Philo / Umbraco.Elasticsearch

Integration of Elasticsearch as a search platform for Umbraco v7.5+
MIT License
15 stars 8 forks source link

un published items #24

Closed ismailmayat closed 5 years ago

ismailmayat commented 5 years ago

The package under the hood is using content service, does it index both published and unpublished items?

Philo commented 5 years ago

Hi @ismailmayat. ES indexing (adding/updating/removing) is as you say triggered via the ContentService and MediaService events primarily.

See https://github.com/Philo/Umbraco.Elasticsearch/blob/master/src/Umbraco.Elasticsearch.Core/EventHandlers/SearchApplicationEventHandler_Base.cs#L50 for details on the specific events that are wired up. The ContentService.Saved event is not by default wired up.

If you wanted to you could probably wire this up yourself and use similar code to that used for the other events to achieve an indexing trigger on content saved?

Does this answer your question?

ismailmayat commented 5 years ago

Not quite I just wanted to confirm that unpublished items do not end up in index. Which if you only have content published event should not. So I have an index and they have a load of unpublished items. This was due to on unpublish the removal not happening due to us using own key for indexing. We fixed this issue then do full rebuild but unpublsihed items are still there. If we publish and then unpublish those items they are removed.

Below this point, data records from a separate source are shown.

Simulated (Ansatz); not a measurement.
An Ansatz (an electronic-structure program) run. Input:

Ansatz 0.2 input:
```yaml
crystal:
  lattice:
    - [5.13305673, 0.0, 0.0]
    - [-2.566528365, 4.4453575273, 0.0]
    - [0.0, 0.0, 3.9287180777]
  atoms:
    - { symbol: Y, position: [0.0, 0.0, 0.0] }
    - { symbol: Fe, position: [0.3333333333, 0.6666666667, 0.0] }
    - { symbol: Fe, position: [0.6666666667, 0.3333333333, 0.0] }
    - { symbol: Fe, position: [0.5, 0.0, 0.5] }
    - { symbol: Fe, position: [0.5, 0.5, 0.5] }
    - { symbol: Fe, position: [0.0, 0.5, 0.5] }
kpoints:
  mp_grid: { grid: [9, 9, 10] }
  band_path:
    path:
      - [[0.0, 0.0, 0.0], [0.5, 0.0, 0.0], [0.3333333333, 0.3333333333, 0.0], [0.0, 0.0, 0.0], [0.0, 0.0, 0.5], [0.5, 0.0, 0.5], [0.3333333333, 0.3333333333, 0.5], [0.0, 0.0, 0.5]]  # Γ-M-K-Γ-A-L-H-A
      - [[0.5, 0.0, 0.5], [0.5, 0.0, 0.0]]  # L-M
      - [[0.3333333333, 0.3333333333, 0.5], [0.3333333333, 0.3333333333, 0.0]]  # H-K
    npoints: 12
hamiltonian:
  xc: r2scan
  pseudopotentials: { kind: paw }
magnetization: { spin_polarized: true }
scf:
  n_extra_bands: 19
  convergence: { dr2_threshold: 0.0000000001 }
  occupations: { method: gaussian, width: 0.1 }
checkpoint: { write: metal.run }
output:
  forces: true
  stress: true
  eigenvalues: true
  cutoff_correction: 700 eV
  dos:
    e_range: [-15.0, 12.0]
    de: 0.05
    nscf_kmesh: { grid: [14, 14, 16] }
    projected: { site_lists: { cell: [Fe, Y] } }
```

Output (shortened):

ismailmayat commented 5 years ago

Ok so update on this. When I delete the index then recreate it then rebuild all is good. All my residual items are gone. I checked the source code and it looks on a rebuild you do not delete the index? I thought that a rebuild deletes it then does full rebuild?

Regards

Ismail

Philo commented 5 years ago

The indices are all listed within the developer section, new indices are created with a timestamp based suffix and an alias is used to "point" to the active index. Once an index is not active it can be deleted manually. They are not automatically removed.

If you had documents that were associated with Umbraco nodes, then when they were deleted/trashed were not removed from the ES index then there maybe an issue to investigate

If your ES index contains items that are not associated (by key) with an Umbraco node there will be no way for that document to be removed as it will not be contained in any triggered content or media events. In this case it will require that a new index is build to cleanse any orphaned documents.

The index creation process is designed to allow a new index to be created in place without affecting the currently active index. Once they index build is completed you can then make the new index active.